## Two-Sample Test for Proportions

The Null hypothesis of "No Effect" can be re-written as:
##### H0: "Proportion of Colds among Placebo users = Prop. of Colds among Vitamin C users"

If H0 is true we could estimate the common proportion P of colds by

### EP = (total no. of colds) / (total no. of Skiers) = 0.17

The z test statistic is then given by:
### z = (obs. difference)/ SE

Where
### (obs. difference) = 31/140 - 17/139 = 0.1

and the SE for the difference is given by the sqrt-law:
### SQRT( EP*(1-EP)*(1/140 + 1/139) ) = 4.57e-4

Therefore the observed test statistic is:
### z = 0.1 / 4.57e-4 = 2.19

From the normal table we obtain the area between -2.19 and 2.19 to be about
97.2%. This means that the tail area from 2.19 to the right is (100%-97.2%)/2
or about 1.4%
We conclude that there is evidence in the observed data against the NULL
hypothesis that "Vitamin C" has no effect on Colds. The p-value is 1.4%.
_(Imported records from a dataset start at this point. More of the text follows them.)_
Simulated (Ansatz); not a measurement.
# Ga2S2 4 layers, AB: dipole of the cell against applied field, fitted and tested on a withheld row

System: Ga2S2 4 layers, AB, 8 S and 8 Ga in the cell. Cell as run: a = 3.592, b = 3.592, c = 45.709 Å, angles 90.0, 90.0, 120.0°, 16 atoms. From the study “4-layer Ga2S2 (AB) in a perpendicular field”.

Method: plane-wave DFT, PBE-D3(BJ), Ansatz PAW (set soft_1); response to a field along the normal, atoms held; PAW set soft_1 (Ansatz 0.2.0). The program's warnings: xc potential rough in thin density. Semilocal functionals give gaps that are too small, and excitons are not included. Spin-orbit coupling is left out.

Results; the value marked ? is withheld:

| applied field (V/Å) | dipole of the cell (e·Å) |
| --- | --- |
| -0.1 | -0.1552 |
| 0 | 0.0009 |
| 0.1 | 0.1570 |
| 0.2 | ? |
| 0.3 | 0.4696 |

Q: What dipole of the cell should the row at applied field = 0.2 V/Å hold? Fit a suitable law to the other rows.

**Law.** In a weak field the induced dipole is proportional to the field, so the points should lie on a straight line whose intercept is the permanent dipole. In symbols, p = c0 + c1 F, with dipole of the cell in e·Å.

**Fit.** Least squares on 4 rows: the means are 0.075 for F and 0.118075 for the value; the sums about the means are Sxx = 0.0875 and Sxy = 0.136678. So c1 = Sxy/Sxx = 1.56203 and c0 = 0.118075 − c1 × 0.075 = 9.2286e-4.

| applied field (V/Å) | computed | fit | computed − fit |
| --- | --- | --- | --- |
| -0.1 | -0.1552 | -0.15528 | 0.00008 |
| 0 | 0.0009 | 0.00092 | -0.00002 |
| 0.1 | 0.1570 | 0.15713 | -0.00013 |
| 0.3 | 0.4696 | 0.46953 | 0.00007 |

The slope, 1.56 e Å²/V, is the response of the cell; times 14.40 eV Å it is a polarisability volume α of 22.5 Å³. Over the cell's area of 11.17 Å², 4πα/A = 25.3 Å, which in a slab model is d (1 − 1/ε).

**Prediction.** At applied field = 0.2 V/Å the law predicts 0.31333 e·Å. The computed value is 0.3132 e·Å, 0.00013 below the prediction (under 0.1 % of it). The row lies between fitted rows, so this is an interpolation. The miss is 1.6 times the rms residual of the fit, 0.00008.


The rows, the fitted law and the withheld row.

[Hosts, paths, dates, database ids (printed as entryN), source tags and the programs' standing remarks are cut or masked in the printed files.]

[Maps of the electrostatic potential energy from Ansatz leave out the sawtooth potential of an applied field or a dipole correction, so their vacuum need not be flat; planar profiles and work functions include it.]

## Solution Using the Chi-square Test

Expected table under independence (the null)

Cold No Cold Totals
Placebo 24.1 115.9 140
Vitamin C 23.9 115.1 139
Totals 48 231 279

Therefore: Chi-square = 4.8 , and the p-value from the Chi-square
table with 1 degree of freedom is less than 5% so we reject the
null. We conclude that vitamin C shows a significant effect.